Thermal gravimetric analysis of KIT-6, 10% HPWA/KIT-6, 20% HPWA/KIT-6 and 30% HPWA/KIT-6

Catalytic studies

Effect of heteropoly acid loading over KIT-6

The transesterification activity of different wt% loaded HPWA catalysts is represented in Fig. 9. The loading of HPWA has a significant impact on the conversion of neem oil, particularly, 20% HPWA/KIT-6 catalyst showed higher conversion. The increasing order of trans-esterification activity was 20% HPWA/KIT-6 (90%) > 30% HPWA/KIT-6 (82%) > 10% HPWA/KIT-6 (70%), respectively. Among the catalyst, 10% of HPWA shows that lower conversion may be due to the low loading of HPWA. Furthermore, 30% HPWA catalyst shows conversion lesser than that of 20% HPWA catalyst, due to their high HPWA amount, it reduces surface area and pore volume. However, the higher conversion was obtained for 20% HPWA/KIT-6 due to their medium acid sites and moderate acid values, and these values lie in-between the 10% and 30% HPWA catalyst. Not only that, their surface area (635.7 m2/g), pore volume (0.6 cc/g), optimum tungsten percentage from ICPOES 15.3% and fine dispersion of small clusters of HPWA on the catalyst surface play a significant role in higher neem oil conversion.

Fig. 9
figure 9

Influence of HPWA loading over KIT-6 in the transesterification of neem oil [Reaction condition: catalyst, 0.35 g; oil, 10 g; 60 °C; run time, 3 h; MeOH/oil (mole), 10]

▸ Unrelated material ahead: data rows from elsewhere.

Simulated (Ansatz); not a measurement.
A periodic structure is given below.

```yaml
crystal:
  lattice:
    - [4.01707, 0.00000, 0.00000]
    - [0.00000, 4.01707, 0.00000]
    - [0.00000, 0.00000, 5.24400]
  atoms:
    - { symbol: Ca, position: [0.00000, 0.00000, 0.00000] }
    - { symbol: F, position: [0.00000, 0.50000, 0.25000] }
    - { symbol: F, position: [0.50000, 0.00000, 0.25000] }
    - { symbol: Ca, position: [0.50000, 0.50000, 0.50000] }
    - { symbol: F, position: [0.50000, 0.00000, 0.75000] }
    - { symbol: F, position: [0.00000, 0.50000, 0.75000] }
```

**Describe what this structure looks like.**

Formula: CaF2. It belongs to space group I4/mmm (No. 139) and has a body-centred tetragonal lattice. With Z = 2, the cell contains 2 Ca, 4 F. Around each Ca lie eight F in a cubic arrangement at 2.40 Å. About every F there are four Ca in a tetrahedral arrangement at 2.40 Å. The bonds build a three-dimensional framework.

Effect of reaction temperature

The effect of reaction temperature on the conversion of neem oil with methanol over 20% HPWA/KIT-6 catalyst was investigated in the temperature between 50 and 65 °C at 3 h under liquid-phase condition, which is represented in Fig. 10. The conversion increases on increasing reaction temperature and the maximum conversion 88% achieved at 60 °C. Initially, monoglycerides (MG) and diglycerides (DG) were obtained at lower temperatures and on increasing the temperatures, these glycerides were fully converted into FAME (Fatty acid methyl ester) even though a trace quantity of monoglyceride was obtained. From this study, the reaction temperature of 60 °C was identified as the optimum for further reaction.

Fig. 10
figure 10

Effect of reaction temperature over 20% HPWA/KIT-6 in transesterification of neem oil [Reaction condition: catalyst, 0.35 g; oil, 10 g; 50–65 °C; run time, 3 h; MeOH/oil (mole), 10]

Effect of reaction time

Figure 11 illustrated the conversion and selectivity of neem oil with respect to run duration. Neem oil conversion of 90% was achieved at 3 h with 20% HPWA/KIT-6 catalyst. The influence of reaction time was significant in 20% HPWA/KIT-6 catalyst. It shows that the conversion increased 1–3 h, and after 3 h, the conversion decreased. It may be due to the deactivation of the catalyst under these reaction conditions. However, the FAME selectivity was obtained at all run duration and the maximum FAME was observed at beyond 3 h. Initially, the conversion of MG and DG was low and on increasing the time, their conversion increased, which may be due to the rapid FAME desorption [43].

Fig. 11
figure 11

Effect of reaction time with respect to 20% HPWA/KIT-6 in transesterification of neem oil [Reaction conditions: catalyst, 0.35 g; oil, 10 g; 60 °C; run time, 1–5 h; MeOH/oil (mole), 10]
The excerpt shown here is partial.